This section reports results from 50 independent runs with each plagiarism penalty setting. As in Sect. 4 the same initial populations are used with each plagiarism value. Some of the differences between this section and Sect. 4 are due to the larger number or runs made, which reduces the influence of stochastic effects.
To gain a measure of the ability of GP to generalise from the example trials, the populations where also tested on the complete set of 50 trails and statistics for the complete set were gathered. This information is used only for reporting purposes and only the current (and previous) trails influence the course of evolution. (As running all programs on all 50 trails is CPU expensive, this data was only collected for the first ten of the 50 runs in each experiment).
Figure 3 shows the evolution of scores using the new dynamic fitness function. Much of the variation between one generation and the next can be ascribed to the different difficulty of the trials. If we consider Fig. 16 we see rather more monotonic rises in program score. Referring to Fig. 3 again, with 50 program runs, we can see a clear separation into runs with low penalty performing approximately 6--9 food pellets better than those with high penalties. This difference is amplified if instead of looking at average performance, we look at the number of runs where at least one solution to the current trail was found, cf. Fig. 17.
Figure 16:
Evolution of maximum, population mean and standard deviation of food eaten
on all 50 trails
as plagiarism penalty is increased.
Means of 10 runs.
Figure 17:
Number of populations containing a solution to current trail
on random trails
as plagiarism penalty is increased.
50 runs.
The random trails seem to be a harder problem than the Santa Fe trail, only three runs
evolved programs which could follow all 50 trails. Another aspect of this increased difficulty is the evolved solution given in [Koz92, page 154,] to the Santa Fe trail scores less than half marks on the random trails. In contrast each of the first programs found which could pass all 50 random trails can also follow the Santa Fe trail.

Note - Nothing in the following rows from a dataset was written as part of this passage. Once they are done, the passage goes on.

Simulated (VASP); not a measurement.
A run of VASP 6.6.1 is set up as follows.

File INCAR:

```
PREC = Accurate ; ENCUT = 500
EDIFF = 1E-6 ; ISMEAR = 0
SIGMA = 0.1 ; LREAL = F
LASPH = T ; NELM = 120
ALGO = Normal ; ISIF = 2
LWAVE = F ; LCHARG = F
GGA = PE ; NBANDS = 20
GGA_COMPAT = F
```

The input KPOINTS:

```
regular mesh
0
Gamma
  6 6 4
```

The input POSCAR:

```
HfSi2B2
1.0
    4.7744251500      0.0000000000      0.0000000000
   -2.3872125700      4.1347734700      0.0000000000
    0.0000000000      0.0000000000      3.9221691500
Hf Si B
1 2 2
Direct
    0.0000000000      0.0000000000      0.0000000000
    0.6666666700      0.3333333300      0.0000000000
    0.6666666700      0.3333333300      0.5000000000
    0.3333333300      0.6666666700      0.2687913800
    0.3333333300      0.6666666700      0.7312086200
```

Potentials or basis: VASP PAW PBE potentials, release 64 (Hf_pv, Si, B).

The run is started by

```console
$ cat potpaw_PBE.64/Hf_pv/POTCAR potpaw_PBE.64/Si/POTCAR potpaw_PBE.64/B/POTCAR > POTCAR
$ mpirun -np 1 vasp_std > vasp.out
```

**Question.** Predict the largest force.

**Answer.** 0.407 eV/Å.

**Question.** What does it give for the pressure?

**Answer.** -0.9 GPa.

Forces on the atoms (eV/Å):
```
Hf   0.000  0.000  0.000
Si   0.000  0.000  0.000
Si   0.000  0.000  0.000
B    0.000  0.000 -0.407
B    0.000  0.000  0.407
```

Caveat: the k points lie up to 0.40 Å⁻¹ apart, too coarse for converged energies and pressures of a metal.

There is some evidence that the random trails are themselves enough to avoid convergence of the GP population. If we look at the fraction of the population created before the first best of generation program is found, cf. Fig. 7, even without a penalty it remains near 100 (i.e. ) rather than falling to near one. With a penalty then it remains near to 200 (like the runs with large or modest penalties on the Santa Fe trail). However lack of convergence would suggest that the fraction of children behaving as their parents would be small, whereas it behaves similarly to the Santa Fe runs and with low penalties (20% or less) the fraction rises to about 80% by the end of the run (cf. Fig. 9). With higher penalties the fraction also behaves like the Santa Fe runs and remains near its initial value until the end of the runs. Again variety is near unity and does not show this convergence at all. (With no penalty then variety reaches 97% on average at generation 50 and with a penalty it is about 95% on average again).
The lower covariance of length and fitness in the initial populations compared to the Santa Fe trail is surprising (comparing Fig. 10 and Fig. 11). Possibly it is simply due to some difference between the first random trail and the Santa Fe trail. Comparing Fig. 11 with Fig. 10 we see there is no longer a clear separation between runs based upon strength of plagiarism penalty. After generation 15 low penalty runs tend to have smaller covariances than with the Santa Fe trail. This is reflected in the generally lower increase in program size. The lower covariance may be simply due to increased randomness in the fitness function. In contrast when we look at the correlation between score and size (i.e. excluding penalty, cf. Fig. 13) the high penalty runs have an obviously lower correlation. This shows that the penalty has changed the nature of the evolved programs. Striking confirmation for this is given in Fig. 15, which shows with the dynamic fitness function and a high plagiarism penalty, programs with very different behaviour evolve than is the case with the Santa Fe trail or with low penalty.
The large number of ant operations per program execution (cf. Fig. 15) might indicate that non-general, or trail specific, programs have been evolved. This is confirmed in that the best scores (averaged over 50 runs) in the last generation are between 66% (100% penalty) and and 81% (20% penalty) for the last trail (cf. Fig. 3) but the best programs in the same populations (averaged over 10 runs) only score 40% (100% penalty) to 73% (0% penalty) when tested on all 50 trails (cf. Fig. 16). That is populations evolved with high plagiarism penalties do considerably better on the immediate training case than they do on the more general one. The difference is not so marked in runs with low penalties.
Considering successful crossovers is more difficult when the fitness function changes as most improvements in performance stem from decreases in the difficulty of the training case from one generation to the next. However in the first ten runs with no penalty there were on average 5,825.5 successful crossovers
and 4,933.2 with 100% penalty. In low penalty runs improvements are found mainly in generations with easier tests but they are spread more widely in high penalty runs.
The scores of parents with dynamic test cases behaves like those with the Santa Fe trail. I.e. runs with low penalties show convergence in that (in all but one of the first ten runs) the scores of the parents of all (or the vast majority) of the children in the last generation are identical (or have one of two values). With runs with high penalty there is more variation (with on average 29.1 different scores acting as first parents to children in the final population).